Is this The New Deal or is this French electronic dream pop band Air?

With their latest album, Gone Gone Gone, the "progressive breakbeat house" band The New Deal seems to have traded in their breakbeats for more mellow beats.

Evolution is necessary, but in this case disappointing to fans who love the band's signature hard bass and beats music. Blame it on maturity, but the quality of music is not lost - it's just different.

The most notable change on this album is the addition of vocalists. Martina Sorbara and Leslie Feist add their song writing and singing skills to the disc. Feist sings on the single and highlight track, "Don't Blame Yourself," a track with thick bass lines and a warm textured sound.

There is nothing wrong with a good chillout album, but for those who want the breakbeats of the old, skip Gone Gone Gone and save your money for one of the band's live CDs. Only then will you be able to get your groove on.

Like with the best musicians, no studio album can really do justice to talent like this.

-Andrea Chiu


Joel Plaskett Emergency

Truthfully Truthfully
MapleMusic Recordings

The East Coast scene saw a lot of action with '90s finds like Sloan, Eric's Trip and the Super Friendz. More recently, Joel Plaskett, former lead singer of Thrush Hermit and the namesake of the Joel Plaskett Emergency, has been one to carry the torch of indie EC rock artists.
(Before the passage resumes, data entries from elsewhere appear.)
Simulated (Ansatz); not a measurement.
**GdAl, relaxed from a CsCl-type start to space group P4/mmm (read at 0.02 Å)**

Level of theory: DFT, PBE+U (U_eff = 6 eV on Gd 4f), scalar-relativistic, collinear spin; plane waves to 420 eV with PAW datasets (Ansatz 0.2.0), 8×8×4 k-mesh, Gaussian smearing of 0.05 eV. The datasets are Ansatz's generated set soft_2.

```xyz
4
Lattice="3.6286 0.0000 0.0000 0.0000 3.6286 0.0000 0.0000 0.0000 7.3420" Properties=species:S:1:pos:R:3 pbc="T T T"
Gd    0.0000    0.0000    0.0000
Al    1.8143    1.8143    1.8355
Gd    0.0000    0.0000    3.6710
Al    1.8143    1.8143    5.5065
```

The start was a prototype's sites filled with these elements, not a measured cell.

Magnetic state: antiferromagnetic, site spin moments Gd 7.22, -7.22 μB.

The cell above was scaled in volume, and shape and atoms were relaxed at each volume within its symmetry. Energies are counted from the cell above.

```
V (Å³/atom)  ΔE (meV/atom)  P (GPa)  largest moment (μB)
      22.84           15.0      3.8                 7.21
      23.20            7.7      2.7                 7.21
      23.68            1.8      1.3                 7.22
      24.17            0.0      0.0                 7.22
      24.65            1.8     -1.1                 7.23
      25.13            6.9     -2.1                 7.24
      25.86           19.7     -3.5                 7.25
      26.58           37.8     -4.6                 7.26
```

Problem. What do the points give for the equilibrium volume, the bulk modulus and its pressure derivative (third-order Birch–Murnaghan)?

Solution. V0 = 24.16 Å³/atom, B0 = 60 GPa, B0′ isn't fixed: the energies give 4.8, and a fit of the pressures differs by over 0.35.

His third solo album doesn't come across as a complete whole, but rather as a collection of singles; The twangy drop-off of the first track "Written All Over Me" is in stark contrast to the groovier call-and-response second song, "Work Out Fine," all the while keeping the garage rock feel. The last few tracks of the album contain a more obvious level of production than the first few, as on "You Came Along" and "Heart to Heart with Lionel"; the effect of this furthers the fragmentary nature of the album.

Truthfully Truthfully shows good promise for the production and creative quality of Canada's indie rock scene, but it's not the crossover hit that Sam Roberts has found himself to be. But that may be okay with Joel; "The Day You Walked Away" laments the departure of certain artists from Halifax to Toronto or Montreal.

-Michael Yokota

 


Madrid

Warm Waters
Aporia Records Inc.

Inadvertently or not, Niagara Falls' Madrid appears to draw upon the best of Réyksopp, Air and Manitoba to create a wonderful album conjuring the ambiance of warm vacation nights. It's truly amazing when electronic music sounds organic and alive, and Madrid, like Manitoba, simply oozes this vibe.

While Manitoba creates music for a sun-blasted summer day, Madrid recalls nights spent in Muskoka or the beach, with water flowing over bare feet.

Warm Waters' electronic music refuses to be a typical electronic piece that falls prey to a deadened beat or boring loops. The music was created by two DJs, working in analogue, often accompanied by live drummers, flutes and vocals.

The vocals shine through a haze, adding another layer to the music, with barely audible lyrics. The music, not contrived lyrics, is the message. The result of this sublime mix? An album that facilitates both a relaxed and intense mood, both upbeat and mellow.